The UK’s film studios are experiencing a serious purple patch right now. But with demand rising for ever bigger spaces for ever bigger movies, lack of capacity could soon be a problem. Leon Forde reports

With its stable film tax relief, respected crews and range of studios, the UK is well established as a global production hub, able to host some of the largest and most challenging feature shoots.

Total production in the UK was worth a record £1.3bn in 2011. And while production dropped in 2012 to £927m (though Skyfall was counted in 2011 figures, despite largely shooting in 2012) the studios sector has reason to be confident about the future.

In addition to continued demand from features new UK tax credits for high-end TV budgeted at over £1m per hour came into effect in April. A report from Wiggin and RSM Tenon estimated the TV credit would generate additional production spend of at least £350m per year.

“You’ve seen record levels of inward investment, you’ve got a good film tax relief, good crews, good talent, the exchange rate is in the right place but demand is outstripping supply, it’s as simple as that,” says Andrew M Smith, director of strategy and communications at Pinewood Shepperton. “And we need to invest now in additional facilities in order to capitalise on the new incentives for high-end TV.”

In addition to an expected upturn in TV, the top-end feature market is also requiring more capacity as Hollywood studios focus on big-budget tentpoles.

According to a market review commissioned by Pinewood, there are around 25 films budgeted at over $100m made annually, and of the 60 films that shot at Pinewood between 2008 and October 2012 almost 50% had production budgets of at least $100m.

Bigger tentpoles mean bigger shoots, leading to a rising demand for larger stages, as well as supplementary space to build sets as well as workshops, offices, etc. “Everything is getting physically bigger and being built bigger,” says Pinewood’s Smith. “That is a trend.”

Last year Pinewood opened its new Richard Attenborough Stage and is also currently building a new 30,000 sq ft stage. In order to meet demand, the Pinewood Group has submitted a proposal for a £200m expansion on its site and adjacent green belt land to build 12 new stages, workshops, offices, backlots and so on. The proposal, which would allow Pinewood to service four major shoots at once instead of two currently, will be considered by the planning authorities in mid May.

The UK’s largest studio operator, the Pinewood Group also owns Shepperton and Teddington. Recent years have also seen Pinewood diversifying, investing in new studios in Toronto and Berlin, with sites in Malaysia and the Dominican Republic to open this year.

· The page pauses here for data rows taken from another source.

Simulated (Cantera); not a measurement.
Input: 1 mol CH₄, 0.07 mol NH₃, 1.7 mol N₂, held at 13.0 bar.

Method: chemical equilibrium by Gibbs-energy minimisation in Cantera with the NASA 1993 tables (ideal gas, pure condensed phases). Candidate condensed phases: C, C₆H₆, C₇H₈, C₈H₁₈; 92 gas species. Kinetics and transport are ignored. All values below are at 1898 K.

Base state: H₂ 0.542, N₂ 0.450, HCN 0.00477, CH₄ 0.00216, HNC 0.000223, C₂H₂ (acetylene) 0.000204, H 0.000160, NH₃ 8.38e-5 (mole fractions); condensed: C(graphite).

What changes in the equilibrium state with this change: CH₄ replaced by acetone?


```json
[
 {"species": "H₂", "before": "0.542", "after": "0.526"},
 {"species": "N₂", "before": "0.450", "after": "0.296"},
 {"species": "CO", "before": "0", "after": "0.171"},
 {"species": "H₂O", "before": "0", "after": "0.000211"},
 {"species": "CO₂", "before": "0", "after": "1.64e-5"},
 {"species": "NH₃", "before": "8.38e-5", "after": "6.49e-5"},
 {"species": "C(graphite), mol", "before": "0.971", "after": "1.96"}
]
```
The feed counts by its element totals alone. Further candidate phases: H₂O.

Most recently Pinewood announced a joint venture deal with Chinese media group Seven Stars as well as a joint venture project in Atlanta, USA. It has also expanded into content, investing in British independent films like Last Passenger through Pinewood Productions, and managing the Isle of Man’s Media Development Fund through Pinewood Pictures.

Another major development in the UK has been Warner Bros Studios Leavesden. The site was used for all of the Harry Potter films, and when the franchise ended Warner Bros bought the site and revamped at a cost of over £100m. It opened last year to all productions.

Elstree Studios is also looking to expand: in September it will start work clearing a four-acre lot on the studio site, which will give it space for additional facilities or backlot.

Expansion in the sector is seen as essential. “We will definitely have a stage capacity problem if nothing changes,” says Iain Smith, chair of the British Film Commission and a producer whose credits include Children Of Men, The A Team and the forthcoming Mad Max: Fury Road. “This is particularly so in the nations and regions where stages, or covered shooting spaces at least, are in relatively short supply.”

As a result, Smith says, production pressure tends to bear down on the south east, “when we should be trying to achieve a greater distribution of production around the UK as a whole”. He points to parts of the UK that have seen the emergence of studio space – such as Titanic Studios in Belfast, the Bottle Yard in Bristol and Roath Lock in Cardiff – but underlines the fact that Scotland still has no significant stage space available. 

Meanwhile, increased use of VFX means more stage work. Elstree has opened a permanent CG studio of 300 sq ft recently. “The idea is that some of the smaller films, or some of the bigger films, just literally want to do pickups with a CG background,” says Roger Morris, managing director of Elstree Studios. “Which is the most economical way sometimes for them to do pickups.”

Operators across the board also report strong interest from a range of film, TV and other projects. Derek Watts, studio executive at 3 Mills Studios says there has been an increase in enquiries from the UK and particularly the US. The studios have also hosted a range of animation, including Tim Burton’s The Corpse Bride and Frankenweenie and Wes Anderson’s Fantastic Mr Fox. “We do feel that we’re well placed to be a home for producers who are going to the use the new tax credits,” says Watts. “So we would anticipate growth in that area.”

 “We’re really excited about the strength the different sectors seem to each be enjoying,” says Piers Read, managing director of Wimbledon Film & Television Studios of the clients coming to the studios. Previously home to The Bill and owned by FremantleMedia the site was bought by its current owners in October 2010 and opened in March 2011.

Wimbledon is opening a newly built third studio of nearly 5,000 sq ft in May. “We’ve actually got the space on site to grow the facility so we can cater to all sectors,” says Read, who adds that the company is considering further expansion with a possible second site in London.

Operating in a complex and competitive global market that can be affected by exchange rates, incentives and other factors, building for the future is a priority say those in the industry. 
“We need to find as much viable work space as possible over the next year or so,” Iain Smith says. “Every production that we have to turn away today is potentially even more future productions lost.”